I’m currently evaluating Ray framework (v1.12.0) for an ML pipeline solution.
As with most of the ML Pipelines, we start to load and transform our dataset. For now, the dataset is composed of a set of files (compressed) with a total size of ~500GB (~30GB compressed).
The files follow a JSONLINES approach where each line of the file corresponds to a valid JSON.
Each of these lines is then fed to the ML Pipeline.
Please note that each uncompressed file can take a max of 12GB and each line in that file has a max size of 1GB. Also, we plan to have TB or even PB of data.
We started by doing the following pipeline. We need to apply some filter on the JSON in that line and then count a property.
def get_aws_filenames(): return ["file1", ....., "fileN"] def filter_line(line): # here we transform the line and load some objects in memory filtered_line = foo(line) return filtered_line def count_stuff(line: bytes): filtered_line = foo(line) return len(filtered_line) def do_everything(s3_file_filename: str): with tempfile.NamedTemporaryFile() as tmp: # .... download file to tmp.name with gzip.open(tmp.name,'r') as fin: counter = 0 for line in fin: counter = count_stuff(line) + counter return counter # Init ray ray.init() # results = ray.data.from_items(get_aws_filenames()) \ .map(do_everything) \ .sum()

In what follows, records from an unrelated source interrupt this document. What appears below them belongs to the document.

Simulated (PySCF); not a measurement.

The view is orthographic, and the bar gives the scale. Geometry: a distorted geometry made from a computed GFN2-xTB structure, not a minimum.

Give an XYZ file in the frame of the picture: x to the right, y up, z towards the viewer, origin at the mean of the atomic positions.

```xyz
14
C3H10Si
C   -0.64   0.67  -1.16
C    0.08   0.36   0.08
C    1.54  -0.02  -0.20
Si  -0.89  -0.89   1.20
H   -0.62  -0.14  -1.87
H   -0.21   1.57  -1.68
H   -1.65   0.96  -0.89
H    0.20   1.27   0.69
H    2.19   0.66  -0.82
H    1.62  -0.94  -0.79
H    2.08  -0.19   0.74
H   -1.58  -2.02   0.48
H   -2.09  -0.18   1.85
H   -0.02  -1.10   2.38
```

As you can imagine this flow does not make sense, what we would like to have is something like:
# All previous functions def download_unzip_and_yield(s3_file_filename: str): with tempfile.NamedTemporaryFile() as tmp: # .... download file to tmp.name with gzip.open(tmp.name,'r') as fin: for line in fin: yield line results = ray.data.from_items(get_aws_filenames()) \ .flat_map(download_unzip_and_yield) \ .map(filter_line) \ .map(count_stuff) \ .sum()
It happens that in this case does not fuse the stages and, eventually, all workers die from OOM errors (i’m using an K8s setup with an headnode with 15GB RAM and multiple worker nodes with 10GB RAM).
How can we solve the issue?
Thanks in advance!